A North Waco Halloween tradition ran into a scare this year with city of Waco event regulations but got a last-minute assist from the city itself.
The grassroots event known as Halloween on Colcord featured hordes of trick-or-treaters, mounds of candy and volunteers cooking up more than 1,000 hot dogs Tuesday.
But on the eve of Halloween, it appeared the city would not be closing off Colcord for the event, which drew an estimated 1,500 last year. That’s because the city said the event needed an “activity permit,” along with event insurance and four police officers.
The problem was that that no one was truly in charge of the festivities, not even the Sanger Heights Neighborhood Association, which has provided volunteers and funding for several years. No one was willing to sign off on the event insurance.
“It’s unusual in that it’s not really an event, and no one is really responsible,” said Luann Jennings, interim president of the neighborhood association. “They’re going to come whether we prepare for it or not.”
But after discussions between Colcord residents, the parks department and Councilman Dillon Meek, City Manager Dale Fisseler said Thursday morning that the city would close the street from 21st to 25th Street, provide the officers and sign off on the insurance paperwork. Donations from the neighborhood association and Antioch Community Church helped pay for the insurance.

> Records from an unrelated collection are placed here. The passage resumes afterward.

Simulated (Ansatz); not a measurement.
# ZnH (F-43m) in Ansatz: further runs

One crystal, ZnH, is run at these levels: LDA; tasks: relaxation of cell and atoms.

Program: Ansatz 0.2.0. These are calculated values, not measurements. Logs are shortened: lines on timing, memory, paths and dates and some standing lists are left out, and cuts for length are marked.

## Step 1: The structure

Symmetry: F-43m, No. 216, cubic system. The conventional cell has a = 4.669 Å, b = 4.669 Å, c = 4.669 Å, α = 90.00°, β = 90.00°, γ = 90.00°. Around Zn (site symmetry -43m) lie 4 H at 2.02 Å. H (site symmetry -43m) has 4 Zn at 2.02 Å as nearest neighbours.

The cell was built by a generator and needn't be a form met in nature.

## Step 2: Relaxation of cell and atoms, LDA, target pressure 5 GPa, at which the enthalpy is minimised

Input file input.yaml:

Fisseler said the city has closed the street for several years, and it has helped make trick-or-treating safer.
“I see this as a safety benefit to the neighborhood,” Fisseler said. “It’s a good event and helps neighbors get to know each other, and that has an impact on crime.”
Meek said the city and neighbors will have time to plan for next year’s closure, but he said he was pleased Fisseler took the action to close the street for safety reasons.
Jennings said she was grateful for the decision.
“I think it helps make everybody safer, and I think it’s great the city was willing to do that,” she said.
The city has closed Colcord on Halloween since 2013, and in the past the neighborhood association has gotten an activity permit without having to have insurance, former association president Fernando Arroyo said. Last year, the association paid for a single police officer at the city’s request.
Colcord Avenue, with its stately houses dating back to the early 20th century, has been a Halloween destination for as long as anyone can remember.
Ed Braig, who lives at Colcord and 22nd Street, said it was one reason he moved to the neighborhood 27 years ago.
“I moved here from Houston, and I was real hesitant about moving into the Sanger Heights neighborhood,” Braig said. “In October, someone told me, go down and look at those houses. I went down there on Halloween and parked my car on 22nd Street, and I stood there in awe. I never could have believed that many kids would be in that neighborhood.”
After that revelation, Braig decided to buy his house and raise a family on Colcord, and now he looks forward to every Oct. 31. For this year’s event, he stocked up with more than 1,000 pieces of candy and decorated his house with a giant dragon.